Ann Arbor (Informed Comment) – Shibley Telhami, the Anwar Sadat Chair for Peace and Development and director of the Critical Issues Poll at the University of Maryland has the results of a sounding done this past summer on American attitudes to Jews and Muslims.
The PDF of his conclusions and those of his colleague Michael Hamner is lengthy, but here I just want to draw attention to some key findings.
The favorability rating of “Muslim people” in the US steadily rose from 46% in 2015, the year ISIL attacked Paris and posed a threat to US allies in the Middle East. In 2015, only 37% of Americans said that they had a favorable view of the Muslim religion. Maybe because Trump made them underdogs in the US during his first term, by 2021 78% of Americans said they had a favorable view of Muslim people. Some 57% had a favorable view of Islam as a religion.
It is a paradox that Americans at some points say they like Muslims, but take a dim view on the whole of their religion. I’m not sure how that works. Moreover, it should be noted that their attitudes toward the religion are rooted in almost complete ignorance. Professor Telhami should ask them sometime about whether they’ve ever read the Qur’an or a book about Islam by an academic specialist. I’d bet only 2 or 3 percent would say “yes.” The Qur’an is the most disliked book in Europe and the US that no Europeans or Americans have read.
By January 2024, a few months after the Hamas attack on Israel of October 7, 2023, only 67% of respondents expressed a favorable view of Muslim people, a decline of 11 points. It went on down to 64% that August, but a year later had risen slightly to 65%.
It isn’t rational that Americans let current events so heavily influence their views of Muslims. The paramilitary wing of Hamas had 30,000 fighters. There are 2 billion Muslims in the world, only 20% of them Arabs. The Palestinians of Gaza make up only 0.01% of the world’s Muslims, who reside in Senegal, Indonesia, Pakistan, Iran, Turkiye, and many other non-Arab countries. And a majority of Palestinians in Gaza disapproved of Hamas in polling before October 7.

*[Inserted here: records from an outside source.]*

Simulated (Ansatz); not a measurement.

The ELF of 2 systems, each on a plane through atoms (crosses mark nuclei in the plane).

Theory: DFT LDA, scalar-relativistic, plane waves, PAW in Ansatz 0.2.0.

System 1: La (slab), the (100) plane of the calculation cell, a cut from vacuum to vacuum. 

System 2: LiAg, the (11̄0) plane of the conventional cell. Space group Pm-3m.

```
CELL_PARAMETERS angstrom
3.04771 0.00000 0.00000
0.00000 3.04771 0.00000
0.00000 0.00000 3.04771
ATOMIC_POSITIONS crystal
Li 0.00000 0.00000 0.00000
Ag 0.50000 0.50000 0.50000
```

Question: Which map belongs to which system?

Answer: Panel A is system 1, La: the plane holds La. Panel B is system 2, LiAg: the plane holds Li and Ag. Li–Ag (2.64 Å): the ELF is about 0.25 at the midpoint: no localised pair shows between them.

Most Americans don’t know any Muslims, and so they let very particular news stories influence how they see them. Polling shows that Americans who do know a Muslim personally have a higher than average estimation of the community and the religion. Muslims in American are probably about 4 million strong, some 1.14 percent of the population.
There is also a strong partisan divide. Even in 2025 amid the Gaza genocide, 82% of Democrats said that they had a favorable view of Muslims. Only 43% of Republicans said that, down from 71% in 2021. Telhami and Hamner find that Republicans who watch Fox News regularly are the most Islamophobic. People who get their news from social media are more positive toward Muslims.

Photo by Kamil Kalkan on Unsplash
In contrast, the favorability of Jews and Judaism has increased across the board. In 2025 some 85% of Americans have a positive attitude toward Jews and 76% think well of Judaism as a religion.
I suspect the small minority of Americans who have an unfavorable view of Jews are on the far right.
An interesting divide has opened up about the definition of antisemitism. They write, “In our 2025 poll, we found that a majority of respondents said that attitudes against Jews (73%) and attitudes against Judaism (55%) were antisemitic.”
I’m not sure what antisemitism could be if not “attitudes against Jews,” but I guess 17% of Americans couldn’t go along with that one. It is also interesting that 45% seem to think you can dislike the Judaic religion and still not be antisemitic.
Many fewer Americans think that a negative view of Zionism equates to antisemitism. Even among Republicans, only 39% hold this view, and only 21% of Democrats do.
Interestingly more Republicans (44%) thought critiquing Israeli policy is antisemitic than thought critiquing Zionism is. Only 21% of Democrats think that attitudes against Zionism are antisemitic, and only 20% believe that attitudes against Israeli policies are antisemitic. In fact, 59%, a clear majority, of Democrats said that attitudes against Israeli policies are not antisemitic.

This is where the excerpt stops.